NYON, Switzerland (AP) — Bodø/Glimt is a feelgood soccer story for the ages just as the divisive and cash-driven Super League project finally ended this month. The timing seems richly ironic.
At the Champions League draw on Friday, Manchester City’s potential opponents in the round-of-16 bracket were two teams representing wildly different visions of European soccer.
Bodø/Glimt, the homely and humble club from a small Norwegian fishing town, or Real Madrid, the aristocrat which drove the Super League toward trying to destroy the Champions League.
“For modern football I think it’s important that a club like ours are a bigger part of this,” Bodø/Glimt chief executive Frode Thomassen told the Associated Press at UEFA headquarters after his club was paired with Sporting Lisbon.
Man City had earlier been given its other option, two games in back-to-back midweeks against Real Madrid. For the fifth straight season. Facing each other for the 12th and 13th times in the Champions League in just over six years.
This is the kind of regular fixture Madrid, Man City and the other 10 storied members of Super League wanted when plotting their breakaway from UEFA in April 2021.
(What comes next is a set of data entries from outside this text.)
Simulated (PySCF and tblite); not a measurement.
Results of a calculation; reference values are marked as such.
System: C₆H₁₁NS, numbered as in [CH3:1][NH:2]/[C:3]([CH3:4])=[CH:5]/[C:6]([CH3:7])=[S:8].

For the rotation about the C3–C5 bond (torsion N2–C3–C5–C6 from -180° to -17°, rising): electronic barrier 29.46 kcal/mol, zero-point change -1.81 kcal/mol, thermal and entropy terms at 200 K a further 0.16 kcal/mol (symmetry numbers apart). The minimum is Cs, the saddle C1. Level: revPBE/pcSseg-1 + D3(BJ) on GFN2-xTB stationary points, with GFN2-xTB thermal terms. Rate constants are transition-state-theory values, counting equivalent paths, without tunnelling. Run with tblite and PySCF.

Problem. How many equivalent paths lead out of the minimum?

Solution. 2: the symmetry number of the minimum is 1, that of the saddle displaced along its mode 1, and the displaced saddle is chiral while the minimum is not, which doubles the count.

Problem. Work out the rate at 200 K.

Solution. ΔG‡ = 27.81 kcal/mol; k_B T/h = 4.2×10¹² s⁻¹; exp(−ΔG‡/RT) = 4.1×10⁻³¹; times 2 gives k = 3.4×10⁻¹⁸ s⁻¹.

In April 2021, Bodø/Glimt was nowhere near being invited to the Super League and had never even played in the European Cup or Champions League.
The Super League collapsed within 48 hours amid a backlash from fans and lawmakers, especially in England.
Five years on, Bodø/Glimt is a Champions League standout reeling off four straight wins in five weeks against wealthy Super League founders: Man City, Atletico Madrid and Inter Milan, twice. Since winning on Tuesday at San Siro, Bodø/Glimt's followers on Instagram doubled to more than 400,000.
“We deserve to be here now,” Thomassen said. “It’s not always about money, it’s about the people and what kind of effort you put into it. To be able every year to take new steps."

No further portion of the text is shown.